We will look at the risks in the major asset classes such as cryptocurrencies, equities, commodities, fixed income and also financial derivatives (with particular emphasis on CFDs and binary options) which are financial products that use the aforementioned asset classes as a reference value (underlying).
The informative purpose of these articles allows us to summarise and synthesise, focusing on the most relevant aspects, so that all our readers are able to easily understand what we are trying to explain.
When we think about the risk of an investment, the first thing that comes to mind is market price variation. This risk is called market risk and tells us what the possible variation in the returns of an asset is as a result of being listed on financial markets. These variations are produced by the interaction between supply and demand.
In order to estimate the behaviour of an asset, we use historical data to perform a statistical analysis and extract a figure (ratio). These ratios allow us to characterise an asset and use it as an indicator to estimate its behaviour in terms of risk.
The measure that is generally used in industry to calculate that uncertainty in the behaviour of a financial asset in the market is volatility. Volatility measures the historical dispersion of an asset’s return relative to its average return. The greater the dispersion of results, the greater the uncertainty, and thus, the greater the market risk. Volatility uses historical data and is used to characterise the market risk of an asset and can help us to estimate its possible future behaviour.
The problem with cryptocurrencies is that in order to be able to carry out a statistical calculation of the data available to us and to extract a ratio that defines it so that it can be used as an estimator of its future risk, we need a sufficiently representative historical series. In addition, from a qualitative perspective, the data cannot behave in an unsteady or erratic way, since we are interested in use its historical past as an estimate of its future behaviour
Additionally, in order for historical data to be used to estimate the future risk behaviour of an asset, we must be able to identify the factors that cause the price movements of that asset. In a financial asset such as a share we have significant explanatory factors. Thus, in terms of risk, the analysis of the historical behaviour of a share is a good statistical tool for estimating its possible future behaviour, since the factors that explain its behaviour tend to be reproduced in the long term.
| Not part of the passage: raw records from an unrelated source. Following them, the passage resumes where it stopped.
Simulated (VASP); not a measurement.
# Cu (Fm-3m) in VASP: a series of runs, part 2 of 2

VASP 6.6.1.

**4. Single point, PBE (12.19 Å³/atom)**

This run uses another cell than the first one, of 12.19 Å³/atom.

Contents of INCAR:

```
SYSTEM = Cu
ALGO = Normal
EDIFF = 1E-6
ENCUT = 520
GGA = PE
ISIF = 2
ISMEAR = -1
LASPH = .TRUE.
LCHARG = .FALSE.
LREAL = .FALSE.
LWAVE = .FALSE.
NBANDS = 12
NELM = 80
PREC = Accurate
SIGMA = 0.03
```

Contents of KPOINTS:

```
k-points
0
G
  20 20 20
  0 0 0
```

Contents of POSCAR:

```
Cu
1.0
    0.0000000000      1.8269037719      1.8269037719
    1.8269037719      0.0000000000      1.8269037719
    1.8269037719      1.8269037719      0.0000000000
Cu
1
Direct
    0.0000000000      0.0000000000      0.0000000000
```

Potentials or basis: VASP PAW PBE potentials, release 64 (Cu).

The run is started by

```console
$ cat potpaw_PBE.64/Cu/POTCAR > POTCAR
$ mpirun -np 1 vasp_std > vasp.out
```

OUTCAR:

In the case of cryptocurrencies there are no relevant factors that can explain their behaviour. This means that their movements are due to factors we cannot determine and therefore the historical data that we could use to estimate their future behaviour does not help us for this purpose (Risk Analysis of Crypto Assets – Two Sigma).
The historical volatility of the major cryptocurrencies has been 4 to 5 times higher than the volatility of one of the major US stock markets, as represented by the S&P 500 Index. This data allows us to draw two conclusions: the first is they are very high risk and the second is that at those levels of dispersion, statistics no longer work correctly to estimate future behaviours.
Another issue we encounter with cryptocurrencies is that if we want to diversify by building a portfolio with some of them, the problem is that the behaviour of cryptocurrencies is highly correlated.
Diversification will reduce the risk of a particular cryptocurrency by its individual characteristics. But, unlike financial assets, faced with different market situations (market risk), the behaviour among them is generally very similar. Therefore, the diversification effect to reduce market risk does not have the intended result.
Cryptocurrencies, because of their particular characteristics, have some additional risks that must be kept in mind:
Cryptocurrencies are intangible digital codes for which there are no property rights. If they are stolen from a virtual wallet, the owner cannot identify the thief either. This is one of the reasons why they are so attractive to hackers and fraudsters.
Also, if the identification code of a virtual wallet is lost, it means the total and unrecoverable loss of its contents.
Cryptocurrencies might be a financial asset of high interest in the not-too-distant future. Its success will depend, mainly, on the degree of acceptance it generates in the general economic and institutional sphere and on the evolution of the regulations of different countries and bodies in order to generate more security for the investor.
Currently, we can conclude that they are assets that, because of their risks, are considered speculative assets.